Speeding up Varnish Cache

TLDR; Don’t send http requests though more tests than you need to, especially 100+ item regexp comparisons.

At work we run Varnish Cache in front of our websites. It caches webpages pages so that when people request the same page it gets served quickly out of cache rather than having to be generated by the application each time. Since pages only change every few minutes (at most) and things like pictures barely every change we can serve 98-99% of request out of cache and handle the website with a lot fewer servers.

Last week I noticed that one of our varnish servers (we have several) was using about 60% of CPU (60% on each core) to serve just 2600 hits/second. In the past we’ve seen the servers get a little overloaded at around 4-5000 hits/second while people on the varnish mailing list report getting over 10,000 hits/second easily. I decided to spend a few hours playing with our varnish config to see if I could speed things up.

I suspected the problem was with some regexps we had in vcl-recv which is run for every request received by the cache. But first I setup a test enviroment to help me trace the problem.

  1. Install Varnish on a test VM ( I’ll call it “server1″ ) with our production config
  2. Run varnishncsa on a production box for a while and copy over the logs  ( I copied 1.6 million lines ) to another VM “client1″
  3. Install some http benchmarking software on client1
  4. Both server1 and client1 were since CPU ( single core ) with 1GB of RAM on server1 and 750MB on client1.
I actually found the benchmarking software to be a pain. I tried httperf, ab, and siege and found they all had their limitations. The hardest bit was we run multiple domains and it was hard to tell a program to “run their this list of URLs and send them all to this IP” so I ended up just creating about 30 host file entries.

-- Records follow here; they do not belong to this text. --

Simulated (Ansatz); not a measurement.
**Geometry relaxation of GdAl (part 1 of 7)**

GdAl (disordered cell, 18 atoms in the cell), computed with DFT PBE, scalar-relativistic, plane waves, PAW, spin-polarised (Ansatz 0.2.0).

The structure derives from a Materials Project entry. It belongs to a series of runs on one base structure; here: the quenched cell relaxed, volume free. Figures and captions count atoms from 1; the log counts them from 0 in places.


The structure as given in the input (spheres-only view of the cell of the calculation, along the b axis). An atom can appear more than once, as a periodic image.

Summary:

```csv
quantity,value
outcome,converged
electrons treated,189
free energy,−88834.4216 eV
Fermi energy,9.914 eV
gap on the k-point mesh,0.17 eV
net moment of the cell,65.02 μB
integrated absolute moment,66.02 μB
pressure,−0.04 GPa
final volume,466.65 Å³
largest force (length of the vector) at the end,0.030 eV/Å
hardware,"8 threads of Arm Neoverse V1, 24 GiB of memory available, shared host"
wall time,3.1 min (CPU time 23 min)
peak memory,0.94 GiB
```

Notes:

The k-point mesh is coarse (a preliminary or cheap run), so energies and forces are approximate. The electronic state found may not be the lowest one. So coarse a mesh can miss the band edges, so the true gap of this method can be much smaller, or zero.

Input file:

After a bit of playing around I ended up using siege for the testing and using the command line “siege -c 500 -d 1” which generated 1000 requests/second and the options “internet = true” (to pick random urls from the file). I used a list of 100,000 urls from production. I found that sending this many requests used about 68% of the CPU on my server1 while sending more requests or using a larger list of urls tended to overload client1. For the back-end I just used our production servers.

To test I ran siege for at least minute ( to get the cache full ) and then ran vmstat and varnishstat to get the CPU and hitrate once this settled down. The CPU usage jumps around by a couple of percent but the trends are usually obvious.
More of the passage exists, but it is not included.